Regulation D

Form D – Notice of Sale Requirements After the JOBS Act

Companies may use an exemption under Regulation D to offer and sell securities without having to register the offering with the Securities and Exchange Commission (“SEC”).

When relying on such an exemption,companies must file what’s known as a “Form D” after they first sell their securities.

Form D is a brief notice that includes basic information about the company and the offering, such as the names and addresses of the company’s executive officers, the size of the offering and the date of first sale.

The SEC recently approved amendments to Form D, adding a box check box requiring issuers to disclose if they are relying on Rule 506(c).

What Is Form D?

Form D is a notice of an exempt offering of securities in reliance upon Regulation D (or Section 4(6) of the Securities Act).

What securities offerings require a Form D filing?

Offerings made in reliance upon Rules 504, 505, and 506 of Regulation D and Securities Act Section 4(5) require Form D filings.

What is the due date for my Company’s Form D?

The Form D must be filed with the SEC no later than 15 calendar days after the “date of first sale” of securities sold based on a claim of exemption under Rule 504, 505 or 506 of Regulation D or Section 4(6) of the Securities Act.

For this purpose, the “date of first sale” is the “date on which the first purchaser is irrevocably contractually committed to purchase the securities.” If the date on which the Form D is required to be filed falls on a Saturday, Sunday or holiday, the applicable due date is the first business day following.

Who receives the Form D when it is filed?
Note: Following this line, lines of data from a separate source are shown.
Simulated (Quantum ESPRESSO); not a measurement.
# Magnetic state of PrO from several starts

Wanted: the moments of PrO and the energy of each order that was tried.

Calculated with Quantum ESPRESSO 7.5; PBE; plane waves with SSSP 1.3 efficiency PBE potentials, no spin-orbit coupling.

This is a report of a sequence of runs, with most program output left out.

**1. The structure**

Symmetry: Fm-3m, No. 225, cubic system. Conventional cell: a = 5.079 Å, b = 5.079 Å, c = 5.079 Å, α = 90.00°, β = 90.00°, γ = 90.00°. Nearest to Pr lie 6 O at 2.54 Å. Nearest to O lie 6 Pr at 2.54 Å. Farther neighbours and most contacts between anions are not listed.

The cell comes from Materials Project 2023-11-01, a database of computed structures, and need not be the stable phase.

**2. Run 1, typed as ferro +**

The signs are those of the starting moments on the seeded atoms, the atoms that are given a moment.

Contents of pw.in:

The completed Form D must be filed with the SEC if the issuer is relying on Rule 506 of Regulation D. Additionally, state blue sky lawsmay require the filing of the Form D along with a filing fee.

How Do I File the Form D with the SEC?

The SEC requires the electronic filing of Forms D through the SEC’s Electronic Data Gathering, Analysis and Retrieval System (“EDGAR”). To use EDGAR, the Company must obtain its own filer identification number and filer access codes from the SEC.